Always keep in mind that a company’s sole purpose is to generate profits and convert these profits into actual cash received. Therefore, a company with huge inventories, by itself, is meaningless. It is in the ability of the company to sell these inventories to its’ customers and convert them to actual CASH that is the crucial to the stability and profitability of a company. The Inventory Turn ratio is a key performance indicator of the company's ability to do so. The components of the Inventory Turn ratio are:
Cost of Goods Sold (COGS)
Cost of goods sold comprises of all direct costs attributable to the production of the goods sold by a company.
Inventories usually consists of raw and packaging materials, work-in-progress, finished goods and spare parts.
Significance of the Inventory Turn ratio
The Inventory Turn ratio allows us to analyze how long it takes for the company to convert its’ inventories into sales to its' customers. This inventory turnover will vary widely based on the industry the company is in. A company selling large, highly customized machineries will have a longer inventory turn compared to one in the Fast Moving Consumer Goods (FMCG) industry.
It is more significant to compare a company’s inventory turn ratio over a period of time or compare the inventory turn of a company with other companies in a similar industry. A short inventory turn (e.g. less that 60 days) is a favorable indicator, as it means the company is holding just sufficient stocks to meet customer demands and less cash is tied up in inventories.
On the other hand, if a company’s inventory turn ratio has increased dramatically over time (e.g. to 120 days currently, from 60 days in prior years), this means the company may be facing problems. A high ratio may indicate that its’ inventories are non-saleable or is facing an overstocking situation. This leads to increase in insurance costs, warehousing costs to house the inventories and possibility of obsolete and damaged stocks. The company may face liquidity issues as too much of its’ operating cash are now tied up in the increasing pile of inventories in its’ warehouses.
Nestlé’s inventory turn ratio indicates a significant deterioration of over 26.8% as compared to last year. Its current inventory turn is now 71 days as compared to 56 days in 2006. This indicates that Nestlé’ is unable to convert its’ inventories to sales as efficiently as in prior years.
Revenues have only increased by 4.29%, yet inventories have increased significantly by 35%. This disproportionate increase in inventories as compared to revenue is highlighted by the deterioration in the inventory turn ratio. A substantial amount of Nestlé’s cash is tied up in its inventories, reducing its operating cash inflow for the year. Management must review this situation closely to ensure that the inventory is managed to prevent an overstock situation.

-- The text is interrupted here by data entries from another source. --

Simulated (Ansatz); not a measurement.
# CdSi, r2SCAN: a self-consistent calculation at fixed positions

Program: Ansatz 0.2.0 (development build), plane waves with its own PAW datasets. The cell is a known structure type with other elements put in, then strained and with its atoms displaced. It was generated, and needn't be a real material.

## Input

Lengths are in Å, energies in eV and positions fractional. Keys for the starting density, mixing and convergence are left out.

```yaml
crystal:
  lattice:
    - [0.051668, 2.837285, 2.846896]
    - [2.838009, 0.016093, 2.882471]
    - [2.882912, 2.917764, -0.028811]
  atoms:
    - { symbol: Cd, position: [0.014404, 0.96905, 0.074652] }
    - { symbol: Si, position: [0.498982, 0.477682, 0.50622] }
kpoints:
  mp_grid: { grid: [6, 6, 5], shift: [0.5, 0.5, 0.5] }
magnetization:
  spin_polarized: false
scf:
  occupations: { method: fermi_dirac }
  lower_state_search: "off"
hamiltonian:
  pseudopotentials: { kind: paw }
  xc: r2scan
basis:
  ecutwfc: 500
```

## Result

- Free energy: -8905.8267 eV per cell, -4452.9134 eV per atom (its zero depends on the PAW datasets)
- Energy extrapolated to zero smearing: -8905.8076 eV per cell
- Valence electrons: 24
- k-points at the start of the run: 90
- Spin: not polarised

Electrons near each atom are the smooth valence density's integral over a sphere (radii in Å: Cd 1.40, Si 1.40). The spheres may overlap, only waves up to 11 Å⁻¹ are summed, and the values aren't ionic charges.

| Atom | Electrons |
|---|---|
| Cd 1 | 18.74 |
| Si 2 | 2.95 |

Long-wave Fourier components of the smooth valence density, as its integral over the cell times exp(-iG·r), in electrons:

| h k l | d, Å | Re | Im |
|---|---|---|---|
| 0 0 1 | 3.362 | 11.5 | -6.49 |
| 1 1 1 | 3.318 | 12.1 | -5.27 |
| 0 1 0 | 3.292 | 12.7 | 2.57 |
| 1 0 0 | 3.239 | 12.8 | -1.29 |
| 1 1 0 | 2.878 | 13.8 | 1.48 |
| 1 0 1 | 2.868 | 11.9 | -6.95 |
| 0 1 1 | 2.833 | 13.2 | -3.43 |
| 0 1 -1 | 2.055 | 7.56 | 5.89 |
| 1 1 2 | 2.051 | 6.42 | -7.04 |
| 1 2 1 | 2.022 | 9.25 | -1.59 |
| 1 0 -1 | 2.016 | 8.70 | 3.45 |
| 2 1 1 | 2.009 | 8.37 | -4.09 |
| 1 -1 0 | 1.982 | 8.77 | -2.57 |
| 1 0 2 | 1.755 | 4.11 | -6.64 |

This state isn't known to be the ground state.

A high inventory turn ratio (especially compared to previous years or companies’ in a similar industry) is undesirable. This means that the company is unable to convert its’ stocks into sales to customers as efficiently as before. Consequently, additional insurance, warehousing and financing costs are incurred to maintain the higher level of inventories. Pay a close watch to the inventory turn ratio as it is a good key performance indicator of the Supply Chain Management function of a company.